I've noticed that when holding a note at any reasonable volume, it becomes vibrato without me meaning it to. This works alright in some songs but it's not the strongest vibrato and there's also a lot of songs that it sounds weird with. Is there any trick I can apply to my technique to keep the note stable? Or is it just a property of my voice that doesn't need fixing?

Here's a short example:
https://soundcloud.com/novaro/vibrato-test/s-ItChU

That doesn't sound like a desirable vibrato--it's a distracting wobble. Vibrato is a point of contention for many singers, but I think that a good, open, healthy production will by default produce a slight, narrow vibrato, which by intentional modification may be made to be a straight tone or a more dramatic vibrato. To be blunt, you are achieving none of those outcomes.

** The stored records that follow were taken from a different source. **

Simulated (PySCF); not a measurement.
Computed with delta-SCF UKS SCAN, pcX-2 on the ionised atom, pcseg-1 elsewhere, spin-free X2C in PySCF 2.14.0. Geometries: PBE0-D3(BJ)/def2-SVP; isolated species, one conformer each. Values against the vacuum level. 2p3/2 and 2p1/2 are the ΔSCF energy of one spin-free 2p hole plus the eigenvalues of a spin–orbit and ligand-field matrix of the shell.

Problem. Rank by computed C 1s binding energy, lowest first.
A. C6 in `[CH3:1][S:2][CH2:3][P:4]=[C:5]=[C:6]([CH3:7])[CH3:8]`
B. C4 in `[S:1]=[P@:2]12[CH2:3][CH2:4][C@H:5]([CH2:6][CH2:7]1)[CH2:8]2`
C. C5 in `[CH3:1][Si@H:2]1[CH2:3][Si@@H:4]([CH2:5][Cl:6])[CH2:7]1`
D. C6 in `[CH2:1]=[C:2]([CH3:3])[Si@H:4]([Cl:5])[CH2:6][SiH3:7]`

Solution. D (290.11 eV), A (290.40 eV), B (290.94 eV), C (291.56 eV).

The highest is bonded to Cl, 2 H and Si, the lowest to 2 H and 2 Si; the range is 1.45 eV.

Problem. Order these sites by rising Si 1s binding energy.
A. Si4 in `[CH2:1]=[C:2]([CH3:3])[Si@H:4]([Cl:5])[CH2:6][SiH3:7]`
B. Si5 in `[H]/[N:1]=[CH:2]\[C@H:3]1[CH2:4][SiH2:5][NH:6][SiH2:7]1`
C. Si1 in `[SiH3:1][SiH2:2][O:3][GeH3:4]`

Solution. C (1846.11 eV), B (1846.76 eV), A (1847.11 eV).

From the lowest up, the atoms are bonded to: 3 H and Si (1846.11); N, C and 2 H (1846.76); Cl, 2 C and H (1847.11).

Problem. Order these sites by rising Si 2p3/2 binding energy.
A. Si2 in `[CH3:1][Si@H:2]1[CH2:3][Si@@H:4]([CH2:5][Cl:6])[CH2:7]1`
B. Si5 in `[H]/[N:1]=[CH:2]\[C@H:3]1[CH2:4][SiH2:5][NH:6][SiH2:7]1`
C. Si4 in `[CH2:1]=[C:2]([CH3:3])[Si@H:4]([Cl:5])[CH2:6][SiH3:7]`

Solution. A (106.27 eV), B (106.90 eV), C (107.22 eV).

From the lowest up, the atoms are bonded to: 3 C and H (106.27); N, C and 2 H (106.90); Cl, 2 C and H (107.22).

To be honest, there's room for improvement in most of aspects of your singing, and I don't think focusing on your wobble should be a priority. Likely a healthier production--more supported breath, a more relaxed tongue and larynx, better posture, etc, will resolve the wobble naturally. This will also improve the pitchyness of your singing. The simplest advice I'd start with is to try to only practice when you can sing out--try to project, as if to the back of a concert hall. What will improve your performance most will be eartraining and musicianship--you're singing mostly out of time, and not a particularly close facsimile of the original melody, with often very bad pitch.

I don't intend to be discouraging--I think you have an essentially pleasant vocal timbre, and these are common problems that can be resolved with some more.